Women lose out -- again: Why the Senate's human trafficking compromise is nothing to celebrate

Senate leadership announced a deal to advance the anti-trafficking bill. Once again, women became bargaining chips

Published April 21, 2015 8:19PM (EDT)

Mitch McConnell and Harry Reid          (Reuters/Jonathan Ernst)
Mitch McConnell and Harry Reid (Reuters/Jonathan Ernst)

Senate leadership announced Tuesday that a deal had been reached over the anti-abortion language in an otherwise bipartisan anti-human trafficking bill. The agreement means that the measure will advance, and clears the way for a long delayed confirmation vote on attorney general nominee Loretta Lynch.

Majority Leader Mitch McConnell blocked the vote on Lynch in order to force action on the Justice for Victims of Human Trafficking Act after a dispute over a provision that would have expanded the Hyde Amendment stalled the process. Minority Leader Harry Reid said Tuesday that the compromise “rejects the expansion of the Hyde language... where it didn’t apply before,” according to a report from U.S. News & World Report.

“We can now say there’s a bipartisan proposal that will allow us to complete action on this important legislation so we can provide help for the victims who desperately need it.” McConnell said.

More on the specifics of the deal from Jennifer Bendery at the Huffington Post:

Under the deal announced Tuesday, the bill will create two funding streams. The first one flows from fines collected from sex traffickers, and would be used for survivor services excluding health care. This stream would not include Hyde Amendment restrictions. The second one would come from community health center funds that are already subject to the abortion limits.

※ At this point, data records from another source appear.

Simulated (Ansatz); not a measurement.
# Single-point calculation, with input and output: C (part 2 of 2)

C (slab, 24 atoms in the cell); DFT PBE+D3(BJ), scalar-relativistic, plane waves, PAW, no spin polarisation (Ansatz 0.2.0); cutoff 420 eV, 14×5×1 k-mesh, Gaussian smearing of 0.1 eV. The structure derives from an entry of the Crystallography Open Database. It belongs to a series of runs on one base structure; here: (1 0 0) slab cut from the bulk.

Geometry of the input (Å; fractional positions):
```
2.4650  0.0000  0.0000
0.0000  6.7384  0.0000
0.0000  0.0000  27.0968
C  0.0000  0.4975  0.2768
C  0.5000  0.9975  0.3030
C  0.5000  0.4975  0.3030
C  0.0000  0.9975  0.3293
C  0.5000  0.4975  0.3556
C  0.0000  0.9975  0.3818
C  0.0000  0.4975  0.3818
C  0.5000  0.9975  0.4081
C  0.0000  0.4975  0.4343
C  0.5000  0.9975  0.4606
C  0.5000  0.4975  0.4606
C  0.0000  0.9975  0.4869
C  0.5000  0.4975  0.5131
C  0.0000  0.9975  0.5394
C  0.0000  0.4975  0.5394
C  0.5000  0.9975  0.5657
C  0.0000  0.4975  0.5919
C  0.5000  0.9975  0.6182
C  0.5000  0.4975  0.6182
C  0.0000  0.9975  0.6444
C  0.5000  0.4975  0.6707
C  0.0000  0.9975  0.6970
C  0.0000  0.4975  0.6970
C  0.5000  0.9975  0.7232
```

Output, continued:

The deal lets both parties walk away with a solid talking point: Democrats can celebrate that they prevented an expansion of Hyde, while Republicans can say they didn't cave on restricting abortion funds.

While disagreement over the Hyde language -- an amendment would have prohibited a victims compensation fund from being used for abortions, the first time Hyde would have applied to non-taxpayer revenue -- clouded the bill's prospects, many victims’ advocates had other issues with the bill and urged Congress to do better.

Kate D’Adamo, national policy advocate at the Urban Justice Center’s Sex Workers Project, told Emily Crockett at RH Reality Check that while she supports the provisions of the measure establishing a federal advisory council made up of trafficking survivors and expanding a federal victims support initiative, these positive elements are stuck in a “rotten apple” of a bill.

Alix Lutnick, senior research scientist with the Urban Health Program at RTI International, echoed the sentiment, telling RH Reality Check that the bill “prioritize[s] the needs of the state, prosecution, and law enforcement over the needs of people who have experienced trafficking.”

Another issue with the framing of the disagreement over the bill -- this idea that abortion politics were getting in the way of support for trafficking victims -- is that made it seem like trafficking is an issue that can be addressed in a single bill. As I’ve written before, that is very much not the case. And now that the trafficking bill is likely to pass, Congress may be content to pat itself on the back for “doing something” about trafficking.

While the deadlock over this bill may be resolved, other issues of crucial importance to addressing trafficking -- both sex and labor trafficking -- remain unaddressed, and will likely stay that way. There are no signs that Congress is getting any closer to passing immigration reform or helping undocumented immigrants obtain legal status. Yet the precarious immigration status leaves people vulnerable to trafficking. So does poverty, homelessness and lack of access to support services for survivors of domestic and sexual violence, none of which have been, or will be, addressed by Republican proposals to slash the budget by $1 trillion, or by the party's continued punting on immigration reform.

Congress may be patting itself on the back for working together and being ever-so-slightly functional, but this isn’t a deal Democrats should be boasting about. Republicans injected Hyde language -- a poison pill that disproportionately harms low-income women and women of color by preventing the use of public dollars for abortion except in cases of rape, incest and life endangerment -- into a measure designed to help victims of sexual violence who may need comprehensive care, including abortion. Democrats may have succeeded in keeping Hyde in its current terrible form, but Congress is still using women's bodies and health as a bargaining chip. Holding women hostage this way is a particularly ugly twist in a trafficking bill, but it's unlikely you'll hear Democrats or Republicans admit it.